July 2005 Column Winner
Being born rural helped
me bond with y'all
By Jeff Kaley, The Duncan Banner

Welcome back to another edition of What the Heck You Talkin’ About, the column dedicated to examining how Americans communicate despite the fact so few of us speak English fluently.
As always, this column is underwritten by the Society of Burned Out Diction Teachers, whose motto is: We’re wasting our time trying to educate people to speak properly.
First, the usual disclaimer. Read my lips: I grew up in the state of Illinois, which is pronounced “ill-a-noy,” not Ill-a-noise! Illinois is a word of French origin, and because of that, “nois” is pronounced “noy.” Anyone who pronounces it noise is kin to that cracker with the golf ball-sized goiter on his neck, who blew away Peter Fonda and Dennis Hopper in the final scene of “Easy Rider.”
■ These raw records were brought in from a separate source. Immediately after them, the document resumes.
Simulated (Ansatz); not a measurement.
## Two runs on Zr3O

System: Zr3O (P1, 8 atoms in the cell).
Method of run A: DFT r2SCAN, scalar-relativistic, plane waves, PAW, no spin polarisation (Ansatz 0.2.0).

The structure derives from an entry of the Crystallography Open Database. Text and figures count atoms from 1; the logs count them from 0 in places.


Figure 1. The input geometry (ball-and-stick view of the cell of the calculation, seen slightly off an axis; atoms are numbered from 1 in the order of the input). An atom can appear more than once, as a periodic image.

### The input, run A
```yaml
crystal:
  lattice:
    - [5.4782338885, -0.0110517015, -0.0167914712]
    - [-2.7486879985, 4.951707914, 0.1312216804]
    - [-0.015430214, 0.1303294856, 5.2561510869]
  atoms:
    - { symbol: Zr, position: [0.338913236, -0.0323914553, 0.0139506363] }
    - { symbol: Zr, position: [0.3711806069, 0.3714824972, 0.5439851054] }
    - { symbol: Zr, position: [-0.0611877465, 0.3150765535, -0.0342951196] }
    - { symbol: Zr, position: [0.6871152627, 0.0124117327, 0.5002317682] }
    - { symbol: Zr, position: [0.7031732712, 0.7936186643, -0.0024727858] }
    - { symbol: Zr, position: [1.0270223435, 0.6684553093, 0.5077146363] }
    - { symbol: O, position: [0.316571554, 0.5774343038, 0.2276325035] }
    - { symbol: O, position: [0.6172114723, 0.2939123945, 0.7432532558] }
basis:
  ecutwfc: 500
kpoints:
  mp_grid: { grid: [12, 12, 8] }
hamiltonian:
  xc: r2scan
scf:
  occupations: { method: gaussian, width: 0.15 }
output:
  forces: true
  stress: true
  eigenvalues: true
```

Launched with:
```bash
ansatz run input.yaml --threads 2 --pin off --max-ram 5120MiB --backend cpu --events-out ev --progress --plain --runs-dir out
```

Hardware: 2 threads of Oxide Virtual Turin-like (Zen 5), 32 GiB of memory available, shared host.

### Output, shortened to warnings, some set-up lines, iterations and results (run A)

Whew! Always good to get that off my chest.
And truth be told, the mispronunciation of my naive state is not limited to folks living south of the Mason-Dixon Line or in Bugtussle, Oklahoma. In my travels, I’ve heard Illinois verbally butchered by otherwise bright people in every corner of this great nation.
And just to show I’m a fair and balanced member of the Diction Police, we from the Land of Lincoln also have vernacular peccadilloes that drive well-spoken people crazy.
There’s that annoying nasal accent that’s peculiar to residents of the Windy City, the Second City, the Hog Butcher of the Nation. Up in Chicago, they even pronounce the name of their city incorrectly. Stop somebody on State Street and they’ll tell you they live in She-Kag-Oh and they’re on the way to pick up a newys-pa-pah.
I’m from downstate Illinois, which is defined as any area outside a 30-mile radius of Chicago. (That’s “sha-cog-oh.”)
Illini from downstate have a couple of location pronunciations that are peculiar only to us. We pronounce Cairo as Kay-roh and Vienna, named for the Austrian city, is called Wye-anna.
Actually, the propensity of downstate Illinois to mispronounce town names is one reason I felt quite at home moving to a state in which Miami is called My-am-ah, instead of “My-am-me,” the preferred pronunciation in Florida and Ohio.
Another shared diction trait that helped me make a smooth transition from rural Illinois to Oklahoma is that downstate Illini have never seen a “g” we couldn’t drop from the end of a word. In Illinois countryside, going is goin’, coming is comin’, dancing is dancin’ and taking is takin’.
(My lovely wife suggests that I’ve just given you too many examples of “g” droppin’. To which I reply with another downstate Illinois expression, “Thppppft.” Then I remind her that she’s from Kansas, where Arkansas is pronounced Are-kansas!)
But back to the shared regional expressions I was so pleased to find when arriving in Oklahoma nearly 20 years ago.
When I got here, I already knew what “shuckins” and” tarnation” meant. I was aware “vittles” had nothing to do with a musical instrument, and that “goin’s-on” referred to activities.
Old-fangled? New-fangled? Sure, I understood.
I felt right at home the first time I heard an Okie intone, “Ahh, pshaw.”
“Fixin’ to go?” You bet I am.
When a newly divorced friend from Marlow proclaimed he’d just gotten “shed of his wife,” I could commiserate. When an Okie said they were “shellin’ a mess a goobers,” I could respond that I used to spend time “shellin a mess a peas.”
I knew how to “take a notion” and then “commence” to actually doing it.
I must admit being a bit taken aback the first time I heard two Okies have this conversation:
“Can I have a Coke?”
“What kind?”
“A Dr. Pepper”
But that odd Okie-ism aside, I’ve felt fortunate to discover that the walls of diction and vernacular between the land in which I grew up and the land in which I’m growing old are not all that high.
Plus, there is one great gift of language Oklahomans have given me, a word that now slides from my lips as though I’ve been saying it since birth.
“Y’all” is one of the most functional words ever created; a magnificent word that can be both singular and plural.
Tarnation! I’ve got a notion I’ll never be shed of usin’ that word for the rest of my life. Thanks, y’all.